And so YHWH acts in a new way. YHWH now calls a foreign man, Abram ("mighty father" or "father of many"), to enact the work of God. Rather than speak to the mass of humanity, expecting them all to do YHWH's will, YHWH now chooses one person through which YHWH will attempt once again to effect the divine work in the world.
First, Abram is given a very hard task. "Go from your country, your kin, and the house of your father to the land that I will show you" (Gen. 12:1). There are in fact four increasingly difficult tasks in this command. Anyone who has experienced the movement from one's native land to another land not her own knows well the wrenching feeling of leaving the loved and familiar for the unknown place with its different languages and cultures and money and customs. And if that were not difficult enough, leaving one's land also means leaving one's kin, the relatives left behind who are anxious for the one they love, along with the pain of the one leaving those they love. Then leaving the father's house means nothing less than severing one's roots from immediate family, parents, siblings, all those most intimate and trusted people who have nurtured and cared most deeply for the departing one. Lastly, and perhaps most dangerously, the chosen one is asked to go into the darkest wilderness "to the land I will show you." Where is this unknown place? How is one to find it? Is it a long journey? How perilous will it be, traveling to the mysterious land? These are monumentally difficult demands.
But YHWH does not send Abram out without some promises, though promises that could be vague to the receiver. "I will make of you a great nation" (Gen. 12:2). What might this "great" mean? Does it mean merely large or vast? Or does this "great" mean significant, important, powerful? How would a lone foreigner hear such a charge? "And I will bless you" (Gen. 12:2). Of what will this blessing consist? Is the blessing connected to the greatness, and if so, how? "And I will make your name great so that you will be a blessing" (Gen. 12:2). Here we are reminded of those foolish tower builders who thought their handiwork would " make a name for ourselves" (Gen. 11:4), but all it got them was multiple languages and a disconnected scattering over the whole earth. Now YHWH proposes to make Abram's name a blessing, yet he must surely think, "How does this blessing work itself out in greatness through my name?"

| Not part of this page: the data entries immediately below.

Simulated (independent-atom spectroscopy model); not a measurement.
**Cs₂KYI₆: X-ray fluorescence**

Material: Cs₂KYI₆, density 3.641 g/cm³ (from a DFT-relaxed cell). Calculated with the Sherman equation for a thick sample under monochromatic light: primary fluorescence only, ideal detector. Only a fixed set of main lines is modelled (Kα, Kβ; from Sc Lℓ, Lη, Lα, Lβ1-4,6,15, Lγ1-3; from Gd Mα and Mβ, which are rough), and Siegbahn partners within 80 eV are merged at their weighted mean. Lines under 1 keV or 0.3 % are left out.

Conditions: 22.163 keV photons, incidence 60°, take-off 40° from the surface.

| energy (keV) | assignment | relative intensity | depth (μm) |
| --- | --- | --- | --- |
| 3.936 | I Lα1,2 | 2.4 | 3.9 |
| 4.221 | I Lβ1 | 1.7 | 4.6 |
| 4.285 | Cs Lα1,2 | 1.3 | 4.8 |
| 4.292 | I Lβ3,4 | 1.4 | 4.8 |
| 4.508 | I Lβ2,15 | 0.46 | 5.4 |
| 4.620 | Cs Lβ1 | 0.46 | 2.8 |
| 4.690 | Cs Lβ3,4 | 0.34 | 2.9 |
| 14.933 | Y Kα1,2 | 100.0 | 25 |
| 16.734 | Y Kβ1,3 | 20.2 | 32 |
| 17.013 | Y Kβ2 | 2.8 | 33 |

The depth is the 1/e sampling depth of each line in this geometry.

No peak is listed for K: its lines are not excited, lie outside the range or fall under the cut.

"I will bless those who bless you and anyone who curses you I will curse" (Gen. 12:3). Well, that sounds pretty good! YHWH promises protection for those who get in Abram's way and help for those who help him. That sounds at once practical and comforting. But the last promise is rather less than comforting. "Through you all the families of the ground will be blessed" (Gen. 12:3). The grammar of the sentence could also yield, "By you all the families of the ground will bless themselves." It is finally impossible to choose which one is intended. If it is the former, Abram is promised that through his very existence all peoples will be blessed. This implies that Abram will directly offer a blessing to everyone. That could surely mean that his life will be defined by the blessing of the world. Of course, how such an amazing thing might come about, the whole world's blessing as the result of the life of this one man, is not suggested at all. And if the latter meaning is intended, that Abram's life will result in all peoples blessing themselves, that could mean that Abram himself will see little or nothing of the results of his life of blessing, since it will only occur within the lives of all peoples as they bless themselves.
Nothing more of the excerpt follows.